What would remind you of Viet Nam? The spicy seafood, the scenic natural resorts, or the Broadway hit "Miss Saigon?"

Now there may be something else, if you pay a visit to the exhibition of contemporary paintings of Viet Nam at the Art Gallery of the Capital Library in Beijing.

Jointly organized by the Ministry of Culture-Information of Viet Nam and the Ministry of Culture of China, the exhibition celebrates the 55th anniversary of the establishment of diplomatic relations between the two nations.

It also rounds off the Week of Vietnamese Culture in Beijing, which also includes singing and dancing performances staged by a visiting Vietnamese delegation.

Running until Wednesday, the art show presents the audience with thick southern Asian flavors, via distinctive Vietnamese music and 45 paintings created by local artists in recent years.

All exhibits on display are said to be the artistic productions of 32 of the most well-known middle-aged and younger painters in Viet Nam.

Do Quoc Viet, a Vietnamese oil painter in his 30s, attended the exhibition's opening ceremony on September 1.

He has brought his oil painting, "Winter Is Coming," to show Beijing audiences this time.

"The painting was produced on a journey I made to several Vietnamese villages a couple of years ago. I adopted the golden yellow as the picture's dominating color, which reflected the great harvest in mountainous areas. Meanwhile I dotted it with red blushes, the outlook of the soil in Viet Nam," Do said.

"The painting feels so peaceful and warm that you hardly connect it with the chilly winter."

Oil paintings on show range from realistic themes to more abstract styles.

Lacquer paintings

Yet what attracts most attention are the 29 featured "polished lacquer paintings."

As Do Quoc Viet explained, the noted traditional Vietnamese art form of polished lacquer painting can be traced back to the French conquest of Viet Nam in the 19th century.

In the very beginning, raw lacquer was used to manufacture living and working tools. Then young students in the French-run fine art schools introduced this kind of natural material into their artistic creations, and thus developed the new art of polished lacquer painting. Thus it has a history of at least 100 years, Do said.

A high quality lacquer painting normally undergoes several instances of polishing in water before being colored.

Painters favored a reddish brown color, the appearance of most soils in the country, and used to add gold and silver into the coloring material to make the painting look even more splendid.

Yet most important, the natural lacquers typical in Viet Nam give the final works a rich yet primitive effect.

"There are a large number of artists who devote themselves to doing lacquer painting now in Viet Nam. And they have experimented a lot to give this kind of traditional art a new look in recent years," Do said.

The younger generation of artists no longer limit their creations only to the raw lacquer and conventional colors. They have brought in other materials, such as eggshell pieces.

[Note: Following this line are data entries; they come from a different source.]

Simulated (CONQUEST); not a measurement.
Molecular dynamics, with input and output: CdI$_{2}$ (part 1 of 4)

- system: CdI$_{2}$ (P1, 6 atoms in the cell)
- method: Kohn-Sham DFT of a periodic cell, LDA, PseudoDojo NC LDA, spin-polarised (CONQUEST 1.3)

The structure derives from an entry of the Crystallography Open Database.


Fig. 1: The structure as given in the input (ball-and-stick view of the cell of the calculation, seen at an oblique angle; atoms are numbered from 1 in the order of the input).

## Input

And yet, many foreign visitors to Viet Nam still prefer the original ones. However, through these lacquer and oil paintings, audiences are able to appreciate the enormousness, purity and elegancy of the Vietnamese culture and the distinguished charms of its contemporary arts.

Other excellent artworks by promising Vietnamese artists can be seen in art galleries across the world nowadays. They make great efforts to not only increase the prosperity of Viet Nam's modern culture, but also to take a place in the world's art institutions, said Vietnamese official delegates in the dedication to the opening ceremony.

"We wish that there could be more exchanges in the art of the lacquer painting with artists from China and other countries. That would greatly help to maintain our creativity," said Do Quoc Viet.

Lacquer painting was first introduced to Chinese people in the 1960s. Since then, the Chinese Government has sent several artists to Viet Nam to learn the antique art. And they have successfully combined the skills of both lacquer painting and traditional Chinese painting, to produce excellent works that show the beauty of these two artistic languages.